Inaction is the enemy. Personal accounts can be part of a solution.

December 13, 2004|Olivia S. Mitchell and Thomas R. Saving | Democrat Olivia S. Mitchell, a professor at the Wharton School at the University of Pennsylvania, and Republican Thomas R. Saving, an economics professor at Texas A&M, were on the President's Commission to Strengthen Social Security.

As is true for all important public policy issues, the proposals for fixing Social Security don't condense easily into simple sound bites. Right now, the debate is being clouded by the claim that creating personal Social Security accounts would give rise to huge "transition costs" that we otherwise would not have to face.

In reality, the question isn't whether or not there will be costs involved in dealing with Social Security's problems, but how much they will be and when they will be paid.

Let's clear the air by reviewing key facts about Social Security. First, the good news: Today's retirees and those nearing retirement will get their benefit checks. Currently, the Social Security system takes in more in taxes than it uses to pay benefits each year.

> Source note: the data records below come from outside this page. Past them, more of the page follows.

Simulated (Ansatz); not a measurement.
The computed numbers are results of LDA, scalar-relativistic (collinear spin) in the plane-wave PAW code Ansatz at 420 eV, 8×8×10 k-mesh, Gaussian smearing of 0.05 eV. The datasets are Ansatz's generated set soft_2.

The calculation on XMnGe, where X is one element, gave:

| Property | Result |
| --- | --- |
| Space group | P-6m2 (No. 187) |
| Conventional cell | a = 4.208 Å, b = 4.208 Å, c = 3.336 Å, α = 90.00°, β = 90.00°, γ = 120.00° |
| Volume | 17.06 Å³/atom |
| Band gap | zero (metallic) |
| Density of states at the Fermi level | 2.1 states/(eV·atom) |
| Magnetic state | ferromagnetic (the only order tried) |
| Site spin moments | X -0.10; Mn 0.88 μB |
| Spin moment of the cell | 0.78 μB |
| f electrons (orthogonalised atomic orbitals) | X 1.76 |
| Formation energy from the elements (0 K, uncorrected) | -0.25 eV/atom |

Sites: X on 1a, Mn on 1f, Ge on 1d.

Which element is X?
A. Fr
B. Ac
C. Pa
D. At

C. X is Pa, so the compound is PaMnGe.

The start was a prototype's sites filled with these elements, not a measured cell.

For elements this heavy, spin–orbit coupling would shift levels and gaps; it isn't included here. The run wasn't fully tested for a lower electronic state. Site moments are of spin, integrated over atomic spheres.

Next, the bad news: In less than 15 years, a shrinking workforce and the retirement of the baby boom generation will result in payroll taxes falling short of what is needed to continue paying Social Security benefit checks. At that point, the system will begin to draw down the Social Security trust fund, made up of surplus payroll taxes previously paid into the system.

Unfortunately, the trust fund is full of IOUs because the government has not saved these surplus payroll taxes. The trust fund simply represents the promise of one part of government (the Treasury Department) to another part (the Social Security Administration) to find those dollars when they are needed.

How much are the IOUs worth? $1.9 trillion. To come up with that, other government programs will need to be cut, taxes will need to be raised or new borrowing will need to occur. And even then, the Social Security actuaries tell us that by 2042 the trust fund will be used up, and there will still be a substantial shortfall between promised benefits and the amount payroll taxes bring in.

Which brings us to the ugly: When the trust fund runs out, benefits will have to be cut by 30% or payroll taxes will have to rise by 50% to 80%.

When you put the good, the bad and the ugly together, what you've got is this: Over the next 75 years, the shortfall between payroll taxes and promised benefits will total $26 trillion (in 2004 dollars). If we had $10 trillion that we could invest right now, we could meet that obligation, but $10 trillion is about the size of the entire U.S. economy. Talk about "transition costs"!

That brings us to finding a way to make Social Security sustainable and solvent for the long run. The bipartisan President's Commission to Strengthen Social Security, convened by President Bush in 2001, proposed offering voluntary personal retirement accounts, similar to 401k plans and reducing the growth rate of future benefits.

Over the long term, the cost of the commission's proposal is far less than having to raise payroll taxes 50% to 80%. In fact, the Social Security Administration estimated that the commission's approach would cost about $700 billion -- much less than the $2 trillion bandied about by the opponents of personal Social Security accounts.

Every year we delay reform of the Social Security system we lose options. We are closing in on the point at which payroll taxes will fall below promised benefits, and we must act to restore the system's crucial role in retirement security.

Americans need a clear understanding of the situation and the costs and benefits of reform. To get the ball rolling, we should start by recognizing the costs of doing nothing and the consequences of inaction.